AA+ Chipset

In 1991 Commodore realized that AAA cost was going high, so they postponed it until 1994 and hesitantly designed AGA and released it in 1992 to keep up with the competitors.

According to Dave Haynie AA+ only existed on papers and the actual design never started due to Commodore's lack of money at the time.

AA+ systems would be shipped with the forthcoming AmigaOS 4 which added RTG support for chunky pixels.

For Chunky pixels support, low end systems would most likely feature a 68020 with full 32-bit memory addressing (i.e. not 68EC020) or even 68EC030 which could handle RTG drivers easily.
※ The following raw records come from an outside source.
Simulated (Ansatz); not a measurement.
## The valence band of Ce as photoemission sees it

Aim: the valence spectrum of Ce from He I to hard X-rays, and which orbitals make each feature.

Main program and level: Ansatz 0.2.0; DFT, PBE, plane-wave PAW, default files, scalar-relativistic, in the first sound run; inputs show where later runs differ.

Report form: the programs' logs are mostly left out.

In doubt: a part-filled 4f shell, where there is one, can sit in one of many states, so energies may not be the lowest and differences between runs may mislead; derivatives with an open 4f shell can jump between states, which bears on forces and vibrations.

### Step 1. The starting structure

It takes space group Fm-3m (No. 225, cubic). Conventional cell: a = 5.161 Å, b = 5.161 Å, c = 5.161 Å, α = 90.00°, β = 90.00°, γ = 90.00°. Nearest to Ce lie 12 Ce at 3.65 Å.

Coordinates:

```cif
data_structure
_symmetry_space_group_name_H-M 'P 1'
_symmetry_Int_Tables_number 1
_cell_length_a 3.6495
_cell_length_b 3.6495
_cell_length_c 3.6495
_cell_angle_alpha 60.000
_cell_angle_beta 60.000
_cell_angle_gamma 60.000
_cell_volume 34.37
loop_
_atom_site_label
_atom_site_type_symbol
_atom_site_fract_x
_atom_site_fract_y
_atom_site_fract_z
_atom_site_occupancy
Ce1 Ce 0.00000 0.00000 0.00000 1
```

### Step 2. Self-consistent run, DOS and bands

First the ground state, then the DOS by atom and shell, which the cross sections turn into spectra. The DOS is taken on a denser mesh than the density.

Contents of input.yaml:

With 57 MHz pixel clock, AA+ could display progressive 800 x 600 @ 72 Hz in 256 colors, or even interlaced 1024 x 768 screens.

A 2X performance might be gained by increasing blitter clock cycle from 7 MHz to 14 MHz, but by doing this AA+ will lose compatibility with a large base of hardware banging software which depend on synchronizing with blitter cycles like most demos and games of that era.

When asked, Lew Eggebrecht VP of Engineering at Commodore stated that AA+ will support 16-bit sound samples, but it is unclear whether this support would be added by adding a DSP chip, or by improving Paula to something better like AAA, although Lew Eggebrecht stated once that DSP will be integrated in all future Amiga chipsets including the low end ones.